Last edited by Guest47904; Dec 20, 2006 at 12:31 PM.
and charge the battery before you kill the alt.
alternators are not designed to charge a dead battery and can very easily fail when doing so, they are only designed to provide power to run the vehicle, and to maintain the battery, a good battery is absolutely needed to get proper output from the alt
alternators are not designed to charge a dead battery and can very easily fail when doing so, they are only designed to provide power to run the vehicle, and to maintain the battery, a good battery is absolutely needed to get proper output from the alt
I think that's what happened before. Somehow the battery had lost it's charge so I jumped it and . . . . . well you know the rest. So I took the battery out - an optima red top - and took it to Advance to have it checked and they said they couldn't check it properly until it was fully charged. So I picked it up later that afternoon and they said it was fully charged and showed no signs of damage or wear but was in good shape. I now have everything back together but was afraid to start it because I wasn't sure if the 11 volts I was getting on the single wire to the back of the alternator was the right volts. Seems now that the reading is normal so tomorrow I will give it a crank!!
Spiral wound glass mat batteries can NOT be charged with conventional chargers. Ask any Snap-On salesman. Sorry but I believe your battery is cooked.
I quote from the December 2005 issue of Super Chevy Magazine.
"However, gel cell batteries introduce silica to the electrolytes, immobilizing the acid and making it less likely to spill. Gel cell batteries typically require a specific charger because the recharging process must be precisely controlled with lower voltages and slower recharge rates, adding to the higher average battery cost of gel cell technology."
It's a shame you didn't give us ALL the information upfront.
So after you test the small plug in wire on the back of the alternator CORRECTLY and eliminate it as the bad guy.
The next thing to do is test the voltage across the battery while the engine is running. Should be about 14 volts. If it's less, swap in a known good battery, (not a spiral wound battery that some numb nuts from Advance or you may have charged on a conventional charger). Then retest it again to see if the voltage across the battery is about 14 volts with the engine running. If it now is about 14 volts, you have definitive proof your spiral wound battery is trashed from charging it with a conventional battery charger.
I quote from the December 2005 issue of Super Chevy Magazine.

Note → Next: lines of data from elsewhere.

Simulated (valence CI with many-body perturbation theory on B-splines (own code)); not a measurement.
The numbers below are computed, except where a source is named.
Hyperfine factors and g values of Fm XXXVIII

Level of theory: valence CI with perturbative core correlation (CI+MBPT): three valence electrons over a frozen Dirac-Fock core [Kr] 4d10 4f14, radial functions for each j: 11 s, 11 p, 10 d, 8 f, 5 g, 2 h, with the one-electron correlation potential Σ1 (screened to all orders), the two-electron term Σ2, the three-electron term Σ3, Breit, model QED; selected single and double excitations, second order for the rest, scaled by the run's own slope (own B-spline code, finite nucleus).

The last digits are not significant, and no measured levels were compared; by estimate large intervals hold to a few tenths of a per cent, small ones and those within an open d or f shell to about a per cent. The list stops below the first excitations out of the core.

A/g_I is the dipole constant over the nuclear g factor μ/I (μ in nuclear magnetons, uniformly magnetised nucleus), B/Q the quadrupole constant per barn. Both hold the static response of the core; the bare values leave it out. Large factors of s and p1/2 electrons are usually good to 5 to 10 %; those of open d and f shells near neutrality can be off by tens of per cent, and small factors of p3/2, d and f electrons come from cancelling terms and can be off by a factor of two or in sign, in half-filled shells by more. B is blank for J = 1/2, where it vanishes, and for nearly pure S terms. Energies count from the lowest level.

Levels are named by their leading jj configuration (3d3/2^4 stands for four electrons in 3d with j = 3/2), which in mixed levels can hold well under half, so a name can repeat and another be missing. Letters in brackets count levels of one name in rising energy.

"However, gel cell batteries introduce silica to the electrolytes, immobilizing the acid and making it less likely to spill. Gel cell batteries typically require a specific charger because the recharging process must be precisely controlled with lower voltages and slower recharge rates, adding to the higher average battery cost of gel cell technology."
It's a shame you didn't give us ALL the information upfront.
So after you test the small plug in wire on the back of the alternator CORRECTLY and eliminate it as the bad guy.
The next thing to do is test the voltage across the battery while the engine is running. Should be about 14 volts. If it's less, swap in a known good battery, (not a spiral wound battery that some numb nuts from Advance or you may have charged on a conventional charger). Then retest it again to see if the voltage across the battery is about 14 volts with the engine running. If it now is about 14 volts, you have definitive proof your spiral wound battery is trashed from charging it with a conventional battery charger.
Sorry for the info on the altima - first time I heard of that info. As for CORRECTLY testing the wire, as stated above I have already done that. It is difficult to test it unless it is unhooked. However, unless i am misunderstanding your battery testing method, I may have a problem. If, indeed, the optima is "cooked" then is there not the possibility that I could damage the alternator again if I start the car and then test the battery with the car running as you suggest?? It shows 12 volts just sitting there so will it hurt to start it up long enough to test the voltage as you suggest and then do the swap if it doesn't measure up????
12 volts across the battery is not good. Unless you are in a cold environment but Fla hardly qualifies for cold. A standard LA battery should read about 12.6 volts. A spiral battery will read higher. With one of the wires off the battery, measure it again. If it only reads 12 volts, either it is low or the battery is shot or your meter is shot.
If the battery is bad, there is no use in testing the alternator since you won't know if the problem you have is the battery or the alternator. The only way to do so is to have all known good components except the last unknown one you are testing for.
Incidentally, have you checked all the connections by removing and cleaning them and particularly the fender clusters and the engine ground strap?
If the battery is bad, there is no use in testing the alternator since you won't know if the problem you have is the battery or the alternator. The only way to do so is to have all known good components except the last unknown one you are testing for.
Incidentally, have you checked all the connections by removing and cleaning them and particularly the fender clusters and the engine ground strap?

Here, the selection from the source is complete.